Comments: Legacy Media Gloats About Fake Steve Jobs Outing

Some interesting ideas, but you're off on a bunch too.

One, Brad lives works from San Francisco, although he does have contacts in publishing.

Two, Brad didn't gloat about beating out bloggers. Lyons did take a dig at Vallywag in his post.

Three, Moreover, "old media" vs "new media" is irrelevant here. There is a very interesting phenomenon as amateur media (people who don't earn their living from content) competes (often quite well) with professional media. But in this split Valleywag and the New York Times are on the same side--we work full time to find out interesting stuff and present it to readers through one or more distribution formats. To do this well we need to have relationships with sources, and those relationships often help and sometimes hurt our mission.

There was a fun game going on among pros and amateurs to answer the implicit challenge of FSJ's anonymity. Brad, the folks at Gawker Media, and anyone else who wanted to join in were on a largely level playing field.

Four, One job that general media has performed forever is to monitor more specialized outlets for items of broader interest. This is good, and indeed, much of what blogs do. Whether attribution is needed depends on the case. But the Internet allows mass publications to offer links to source material and other commentary more easily and the blog culture is helping encourage that.


Posted by Saul Hansell at August 8, 2007 07:56 AM

Hi Saul,
I actually never said that Brad gloated. I didn't mean to imply everyone I discussed in my post did.

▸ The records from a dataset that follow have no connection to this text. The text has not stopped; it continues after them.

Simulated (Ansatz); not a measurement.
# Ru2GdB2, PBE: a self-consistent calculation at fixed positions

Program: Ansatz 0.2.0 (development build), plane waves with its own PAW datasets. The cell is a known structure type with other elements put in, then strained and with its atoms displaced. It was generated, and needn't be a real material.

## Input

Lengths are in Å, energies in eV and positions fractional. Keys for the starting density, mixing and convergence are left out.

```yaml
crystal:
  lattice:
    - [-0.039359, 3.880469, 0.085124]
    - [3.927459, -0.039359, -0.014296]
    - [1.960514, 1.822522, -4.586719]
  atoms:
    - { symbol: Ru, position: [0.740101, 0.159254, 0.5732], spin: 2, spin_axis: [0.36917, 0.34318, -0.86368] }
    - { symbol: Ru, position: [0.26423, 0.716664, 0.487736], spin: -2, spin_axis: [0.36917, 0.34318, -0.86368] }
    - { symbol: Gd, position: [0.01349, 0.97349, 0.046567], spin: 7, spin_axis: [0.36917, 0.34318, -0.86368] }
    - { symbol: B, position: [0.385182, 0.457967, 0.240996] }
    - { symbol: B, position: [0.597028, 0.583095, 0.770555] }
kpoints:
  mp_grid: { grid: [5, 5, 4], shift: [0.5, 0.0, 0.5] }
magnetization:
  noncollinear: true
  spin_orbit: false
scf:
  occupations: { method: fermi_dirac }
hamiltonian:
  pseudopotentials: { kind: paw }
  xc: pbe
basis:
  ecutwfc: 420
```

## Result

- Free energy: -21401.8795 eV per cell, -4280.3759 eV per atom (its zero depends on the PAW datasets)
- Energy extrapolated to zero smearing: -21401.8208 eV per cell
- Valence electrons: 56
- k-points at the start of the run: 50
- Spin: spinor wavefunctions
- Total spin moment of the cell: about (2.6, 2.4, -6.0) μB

Sorry for that confusion. I mean that the article embedded under the phrase "there's been a lot of gloating" was the one doing the gloating.

It's located here:

and if you read it, all the way through it's gloating about how it was traditional media that figured out that a traditional media person wrote the blog:

"Now for the really good part: Both the blogger and the guy who outed him are from staunch bastions of Old Media, Forbes magazine and The New York Times."

and then this a little further down:

"Reached by cell phone in Maine, where he had just begun a family vacation, Lyons said he has heard from several friends who found it ironic that someone from a "dead-tree" media outlet, and not a fellow blogger, had succeeded in solving the puzzle."

"'They said the blogosphere is so nearsighted that they only know the world they inhabit,' Lyons said, noting that several bloggers were trying to use high-tech tricks such as tracing the electronic signatures of e-mails to figure out who Fake Steve was."

"Meanwhile the Times reporter did some shoe-leather reporting by contacting people in the publishing world to gather hints from a proposal for a book that Fake Steve is coming out with in the fall."

My issue with this article is that the author (not stated, just AP.. why do they do that?) does make it sound like a battle, when I think it's a symbiotic relationship, that between bloggers and reporters/Legacy media. And I think it's not good, so my post is in response to this article. I linked to it, thinking that would be clear. I'll modify my post above to make it more so.

I'll also correct that Brad doesn't live in Manhattan, but working for the Times, he must go there, and have contacts in other related businesses. (My other NYTimes reporter friends that live here got to NYC regularly to check in and work back there.) My point is, that's access, that many other bloggers living in Iowa or SF don't have. I also don't think the whole blogosphere can be characterized in one fell swoop, and neither can legacy media, but the writer did it, and I continued the generalization, which actually isn't really good. But my overall point was that the larger conversation that happens daily is more important, and those are personal, that no group is "nearsighted" as a group, or better than another.

I appreciate that Brad did the work to find out who FSJ was; I don't appreciate the AP person telling us legacy media is better than those of us who don't have access and that because the clue was about finding out through publishing circles that somehow bloggers writers aren't as clever.

That framing by AP does make it sound like a battle, and Legacy media won. It's the tone of that article that bothers me. Since it's inside baseball in terms of the contest or game that went on, I can't tell that. I can only read that article, sent to me by someone, and I react, thinking -- why is this an either or for the author, instead of really about conversations between new and old media that go on daily online? Because it doesn't sell newspapers. And it feels distorted. So that's why I said something.